The Capitals looked for revenge Sunday night against the Fife Flyers. After losing in Kirkcaldy by a score of 6-2, the Capitals returned home to Murrayfield to face their neighbours yet again. The Capitals would be presented with a golden opportunity to open the scoring, when Fife’s Liam Heelis would go to the box for boarding 1:30 into the period. Despite keeping good control of the puck and working it around Fife’s zone relatively well, the Capitals could not score on the powerplay. At 8:17, Jay King would receive a penalty for hooking, giving Fife their first powerplay. Due to good aggressive penalty killing from the Capitals, Fife were unable to generate many chances on their man advantage. Most of the period would consist of back and forth, evenly balanced hockey, though the Capitals looked far more secure defensively, with positioning more akin to the Coventry game than their last home match against Cardiff. Both teams would be penalized within a minute of each other, leading to some 4v4 hockey. During this period, Pavel Vorobyev showed his strength on the penalty kill ensuing after the 4v4 play, holding the puck against the boards in Fife’s zone and fighting off two Fife players to keep it there. Despite their solid looking play, the Capitals gave up a goal late in the period to Carlo Finucci, who was the recipient of a lucky bounce which beat Pavel Shegalo at 17:59. Sergei Banashkov had the best chance for the Capitals, going in on a breakaway after the goal, but was stopped by Fife goalie Andy Iles. Nikita Kolesnikovs threw a monster hit with 3:10 remaining in the period, showing why the Capitals resigned him.

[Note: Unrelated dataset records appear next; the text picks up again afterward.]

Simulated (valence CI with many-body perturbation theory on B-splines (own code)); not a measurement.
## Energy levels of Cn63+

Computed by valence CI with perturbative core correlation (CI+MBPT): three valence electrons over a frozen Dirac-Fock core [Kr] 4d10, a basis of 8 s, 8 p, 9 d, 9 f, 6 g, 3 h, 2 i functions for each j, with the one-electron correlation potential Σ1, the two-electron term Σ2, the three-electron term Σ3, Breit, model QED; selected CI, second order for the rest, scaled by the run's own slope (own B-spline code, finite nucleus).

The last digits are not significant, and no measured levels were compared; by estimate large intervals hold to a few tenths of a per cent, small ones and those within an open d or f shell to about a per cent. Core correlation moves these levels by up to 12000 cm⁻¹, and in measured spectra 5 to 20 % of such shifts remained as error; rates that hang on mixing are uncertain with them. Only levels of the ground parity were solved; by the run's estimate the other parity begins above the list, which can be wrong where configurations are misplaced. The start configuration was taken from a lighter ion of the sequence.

Score after one: Capitals 0 Fife Flyers 1
The Capitals started off the period on the defensive, as Fife established a brief period of control. Shegalo was up for the test, and flashed his glove to deny the Flyers a goal. Things would go worse for Fife as they received a penalty (Danick Gauthier for charging). On this powerplay, from behind the net, Pavel Vorobyev would win a battle, forcing the puck to Dylan Anderson who passed the puck into the slot, and it was eventually forced in by Michael D’Orazio from in close. Tie game. Unfortunately, the lead would not last long as Fife charged into the Capitals’ zone on a 2v1, and Charlie Mosey ended up on the receiving end of a cross ice pass which left Shegalo helpless to prevent Fife from regaining the lead. The Capitals would receive two penalties during the period, and demonstrated so far in the game a superior penalty kill. The PK team of Juris Upitis and Igor Valeyev have looked utterly dominant in shutting down Fife, along with defencemen Kolesnikovs and Teslyukevic. The Capitals would be gifted 40 seconds of 5 on 3 powerplay at 14:22, but were unable to score on the 5 on 3 or during the 5 on 4. The Capitals simply could not pull the trigger for a shot, and wasted a golden opportunity to tie the game again at 2.
Score after two: Capitals 1 Fife Flyers 2
The game would unfortunately fall away from the Capitals in the 3rd period. After another successful penalty kill, with particularly strong play from Nikita Kolesnikovs, the Capitals would give up two goals in three minutes, the second of which was on the powerplay when the Capitals let Fife forward Evan Bloodoff walk into the slot and score into a partially open net. The Flyers would score another powerplay goal at 11:57 from Peter Leblanc, which forced the Capitals into a goaltending change, replacing Shegalo with Jordan McLaughlin. Ultimately, the Capitals were downed by their inability to generate effective offense against Fife. They once again fell into a pattern of taking the puck into traffic, easily letting the Flyers backcheckers steal it and start a breakaway rush.
Final Score: Capitals 1 Fife Flyers 5
- Penalty kill puts on a show
Don’t let the two powerplay goals against distract from this brilliant PK performance from the Capitals. They killed off 5/7 powerplays against, and Upitis along with Valeyev played their roles effectively and practically shut down the Fife powerplay. Shegalo also did his part to keep Fife off the board, though his rebound control in this game was not as good as in previous games. “I thought we played two good periods,” said alternate captain Mike Cazzola after the game when I spoke to him. “I thought we matched them for 40 minutes, and it wasn’t until a couple of small breakdowns in our D-zone…and that’s what happens when you play a good team.”
2. Offensive struggles
Again, I noticed the Capitals were unable to establish any sort of cycle or control in the offensive zone, regardless of the presence of Pavel Vorobyev on the top line. Often times, I would look up to notice one Capital forward taking the puck into the Fife zone all alone, surrounded by white jerseys, only to have the puck stolen off of him easily. This strategy only works when the opponent makes a mistake or if the Capitals get lucky, and today, they weren’t at all lucky. Of the 43 zone entries we were able to track from the Capitals, 31 of these entries were controlled entries over the blue line, which works if there is support for the puck carrying player. However, tonight for most of their attempts there was no support. Fife were just that much better at their rushes offensively this game.
3. Decision making breakdown
Especially evident on the powerplay, the Capitals exhibited poor decision making offensively tonight. There were times when a lane would be wide open for a forward or defenceman to waltz into and take a shot, but they just were blinded tonight, and simply didn’t recognize this, opting to try risky or ill-advised passes. For most of these passes, I saw the idea and recognized they could have been a potentially high danger chances for the Capitals, but their execution was off, either due to tiring skaters, or simply a lack of the appropriate skill.
The Capitals play at home next on the 10th of December against Coventry.